Rocky Barker: House GOP stops short of halting monuments

In a vote last week, House Republicans expressed their opposition to a president’s power of protecting special places with a signature alone.

Despite their distaste for the unilateral exercise of presidential power, the vote was relatively close, passing 222-201 Wednesday.

That’s because Americans of all political persuasions love national parks and national monuments.

The bill would require a full environmental review under the National Environmental Policy Act before a monument larger than 5,000 acres could be created under the Antiquities Act of 1906. Both of Idaho’s Republican congressmen, Mike Simpson and Raul Labrador, supported the bill written by Republican Rep. Rob Bishop of Utah.

From timber sales to grazing permits, Republicans have been seeking to avoid full environmental reviews. But for land preservation they want more red tape.

That doesn’t translate automatically to less preservation. In Idaho’s congressional delegation, only Labrador has not gone on record supporting more protection for the Boulder-White Clouds, which is under consideration by the Obama administration as a national monument.

But even Labrador isn’t saying he’s against protection.

“Federal designations have too great of an impact on the individual states and should not be made without the participation of those closest to the ground,” said Todd Winer, a spokesman for Labrador. The bill that passed the House “would require the president to consider the input of local communities and states before declaring new national monuments.”

The irony wasn’t lost on preservationists that many areas that have bipartisan support for a monument have been held up in the House committee Bishop will chair if Republicans hold on to the House in this year’s elections.

Simpson’s own Central Idaho Economic Development and Recreation Act, which would protect 322,000 acres of the Boulder-White Cloud Mountains in three separate wilderness areas, can’t get a hearing in the House Resources Committee. It is Congress’ intransigence and the occasional immediate threats that pop up that have made the Antiquities Act so popular with Republican and Democratic presidents.

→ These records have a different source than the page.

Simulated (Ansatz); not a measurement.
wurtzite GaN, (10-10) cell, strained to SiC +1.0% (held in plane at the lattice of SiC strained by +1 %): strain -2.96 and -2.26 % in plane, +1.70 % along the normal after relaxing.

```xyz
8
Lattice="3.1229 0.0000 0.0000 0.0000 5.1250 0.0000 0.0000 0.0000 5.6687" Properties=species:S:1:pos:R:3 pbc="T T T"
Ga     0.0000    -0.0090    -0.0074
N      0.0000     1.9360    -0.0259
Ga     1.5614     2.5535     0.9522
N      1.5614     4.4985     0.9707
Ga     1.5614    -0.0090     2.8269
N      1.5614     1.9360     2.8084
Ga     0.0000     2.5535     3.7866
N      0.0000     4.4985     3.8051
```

That said, there is now an implied demand for presidents and the Cabinet secretaries involved in designating monuments to hold a public process and engage with state leaders before a president signs a designation. After President Clinton suddenly set aside the Grand Staircase-Escalante National Monument in southern Utah on the eve of the 1996 election, Interior Secretary Bruce Babbitt shifted gears.

He conducted several tours of the West to meet with communities where the Clinton administration was considering monuments, including Idaho. Babbitt made trips to Arco and Boise before Clinton expanded the Craters of the Moon National Monument in early 2001, one of six in the last week of his term.

Clinton stopped short of designating a monument in the Owyhee Canyonlands. But the clear national interest in the desolate desert landscape – once proposed as a national park – prompted Owyhee County to begin its own collaborative process, examining how to preserve both the wilderness and the ranching culture that is so important to its residents.

Eventually, Republican Sen. Mike Crapo led the effort to protect 512,000 acres of wilderness as part of a comprehensive bill that has transformed the relationship between the conservation community and Owyhee County’s ranchers. An examination of possible monument status by former Interior Secretary Dirk Kempthorne of the area around eastern Idaho’s Mesa Falls has, years later, prompted a study of the future of the greater Island Park area near Yellowstone National Park.

As with the Owyhee Canyonlands, the national interest in that area will never recede. So leaders in Fremont County want to have their own vision – or at least share their information – before others come in and put their own stamp on it.

The Antiquities Act, like so many institutions in our democratic republic, grew from our Constitution’s checks and balances and has instilled a creative tension. The House-passed monument bill, though unlikely to go anywhere in the Democratic Senate, is the latest chapter.

Bishop could have brought up a bill to reverse Staircase-Escalante, or any of the recent national monuments that President Obama has established. He didn’t because today, even in Utah, the monument is popular.